Schools worry about 202

Potential traffic, noise, pollution concern board

Corinne Purtill
The Arizona Republic
Nov. 10, 2005 12:00 AM
 

Members of the Kyrene School Board want to get the word out to Ahwatukee Foothills parents - even if the proposed South Mountain Freeway (Loop 202) won't affect your home, it could still affect your children.

That concern was evident in a volley of questions served to representatives of the Arizona Department of Transportation at the board's meeting Tuesday night. Board members pressed for details on noise, air pollution and traffic.

"If your house isn't directly affected you think: 'It's not going to bother me,' " board President Rae Waters said at the meeting, "but it will affect you when you start taking your children to school." 

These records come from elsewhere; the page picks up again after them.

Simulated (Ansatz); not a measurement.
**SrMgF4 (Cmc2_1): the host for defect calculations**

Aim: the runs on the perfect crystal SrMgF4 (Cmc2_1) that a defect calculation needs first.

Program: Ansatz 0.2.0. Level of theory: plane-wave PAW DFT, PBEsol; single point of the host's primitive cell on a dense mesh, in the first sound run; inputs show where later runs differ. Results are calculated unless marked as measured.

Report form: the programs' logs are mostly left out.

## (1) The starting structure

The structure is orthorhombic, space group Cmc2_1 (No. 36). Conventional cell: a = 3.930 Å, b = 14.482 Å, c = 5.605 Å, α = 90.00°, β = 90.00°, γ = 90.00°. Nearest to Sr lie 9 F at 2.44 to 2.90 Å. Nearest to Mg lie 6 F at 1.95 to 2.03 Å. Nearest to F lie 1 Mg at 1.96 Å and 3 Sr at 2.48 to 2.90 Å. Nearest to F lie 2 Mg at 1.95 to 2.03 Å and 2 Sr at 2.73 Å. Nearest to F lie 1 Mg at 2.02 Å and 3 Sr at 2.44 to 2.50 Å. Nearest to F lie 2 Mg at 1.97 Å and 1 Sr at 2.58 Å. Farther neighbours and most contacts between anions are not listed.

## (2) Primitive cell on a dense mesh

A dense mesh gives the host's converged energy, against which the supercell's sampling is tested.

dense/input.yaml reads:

ADOT officials were on hand to show the Kyrene Elementary School District governing board the proposed freeway's potential impact on lower Ahwatukee schools.

As now designed, the freeway would run along what is now Pecos Road, skirting and in some cases passing through neighborhoods. It would be just south of Kyrene de la Estrella Elementary School and Kyrene Akimel A-al Middle School east of 24th Street, and Kyrene de los Lagos Elementary School east of 32nd Street.

Kyrene de la Sierra Elementary, east of Desert Foothills Parkway, would not be substantially affected by the freeway, officials said at the meeting.

As designed now, the freeway would abut Lagos Elementary. ADOT would be responsible for the cost of building a barrier between the school and the freeway, spokesman Matt Burdick told the board.

Board members asked about noise and fumes from the freeway. ADOT said that measures such as rubberized asphalt would keep the freeway below acceptable noise levels, and that it would follow Environmental Protection Agency guidelines on pollution.

Lagos Principal Jim Strogen is a member of the South Mountain Citizens Advisory Team, a volunteer group of residents that meets with ADOT. He said he is concerned about possible noise, pollution and hazardous materials from the freeway.

The board also eyed with concern a proposed interchange at 32nd Street. The ramp was not part of the freeway's initial design presented in the 1980s.

Strogen is also worried that the 32nd Street interchange would bulldoze some of his students' homes.

"The unsettling nature of the freeway is a concern to our community," Strogen said. "This could have a tremendous impact on the Lakewood community."

Development has sprung up near that intersection in the years since, including dozens of homes and several schools.

Although the design does not threaten the buildings, members asked whether freeway traffic would pose a danger to commuting students and parents.

"We have an enormous traffic congestion on 32nd Street without anything happening there now," Superintendent Maria Menconi said.

Phoenix has already asked ADOT to remove the interchange from the design.

Residents will be able to see how the freeway would look with and without the interchange at a public meeting next week (see box).

Strogen has been regularly updating Lagos parents and school community members on the freeway. Waters asked ADOT to work with the district to provide information for Estrella and Akimel A-al parents.